July 13, 2016 by Luis Tsukayama Cisneros

On 10 July it was Marcel Proust's birthday. I am still reading À la recherche du temps perdu (In Search of Lost Time, or Remembrance of Things Past... or A la Búsqueda del Tiempo Perdido, as I am reading it in Spanish), taking my time with it, trying to read the way the book itself shows its reality: in detail, with caution, creating a world with every sentence. It is not easy or fast, but as one of the people in this article says "Proust sought to translate into words a phenomenology of human experience." Perhaps it is because this is also my own obsession (one which doesn't easily let me focus on academic knowledge) but I find Proust's work not only extraordinary but moreover essential; as someone who feels, remembers, thinks, experiences and lives. 

 

... and really, it's not that difficult to read. Just be sure to enjoy the long and chunky sentences... and turn off your cell phone and/or computer for a while.
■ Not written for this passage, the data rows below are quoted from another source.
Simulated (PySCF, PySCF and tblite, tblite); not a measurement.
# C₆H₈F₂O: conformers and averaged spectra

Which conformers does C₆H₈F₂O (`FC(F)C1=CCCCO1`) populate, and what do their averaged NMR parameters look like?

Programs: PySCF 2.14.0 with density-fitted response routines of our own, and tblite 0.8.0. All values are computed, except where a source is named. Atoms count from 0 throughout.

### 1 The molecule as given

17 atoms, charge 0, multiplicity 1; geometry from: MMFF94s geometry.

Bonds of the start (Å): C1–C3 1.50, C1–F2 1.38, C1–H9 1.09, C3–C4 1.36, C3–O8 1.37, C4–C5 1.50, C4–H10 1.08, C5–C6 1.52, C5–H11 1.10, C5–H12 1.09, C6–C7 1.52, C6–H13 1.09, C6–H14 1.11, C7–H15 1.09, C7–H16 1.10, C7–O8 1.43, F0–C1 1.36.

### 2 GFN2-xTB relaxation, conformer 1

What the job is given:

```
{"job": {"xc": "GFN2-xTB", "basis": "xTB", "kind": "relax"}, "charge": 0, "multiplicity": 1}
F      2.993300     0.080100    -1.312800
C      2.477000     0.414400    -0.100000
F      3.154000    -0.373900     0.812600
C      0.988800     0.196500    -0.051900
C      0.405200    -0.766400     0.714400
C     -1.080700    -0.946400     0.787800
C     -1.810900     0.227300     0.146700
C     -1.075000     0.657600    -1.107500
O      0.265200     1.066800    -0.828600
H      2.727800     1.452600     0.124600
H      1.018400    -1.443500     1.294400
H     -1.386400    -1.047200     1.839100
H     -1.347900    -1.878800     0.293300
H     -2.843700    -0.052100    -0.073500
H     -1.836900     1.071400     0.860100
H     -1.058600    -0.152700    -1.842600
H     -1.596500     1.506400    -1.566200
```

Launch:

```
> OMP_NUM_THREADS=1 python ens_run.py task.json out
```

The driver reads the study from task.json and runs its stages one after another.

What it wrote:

Original source: Six Writers on the Genius of Marcel Proust

"There was a time when literature was a main means of deep inquiry, when the human knowledge acquired by writing/reading a book was extremely valuable. One might long—as I do—for those days, particularly now when much of contemporary U.S. literature is pseudomoralistic epiphany peddling and/or empathy porn. When I want to restore my faith in literature, I read Proust."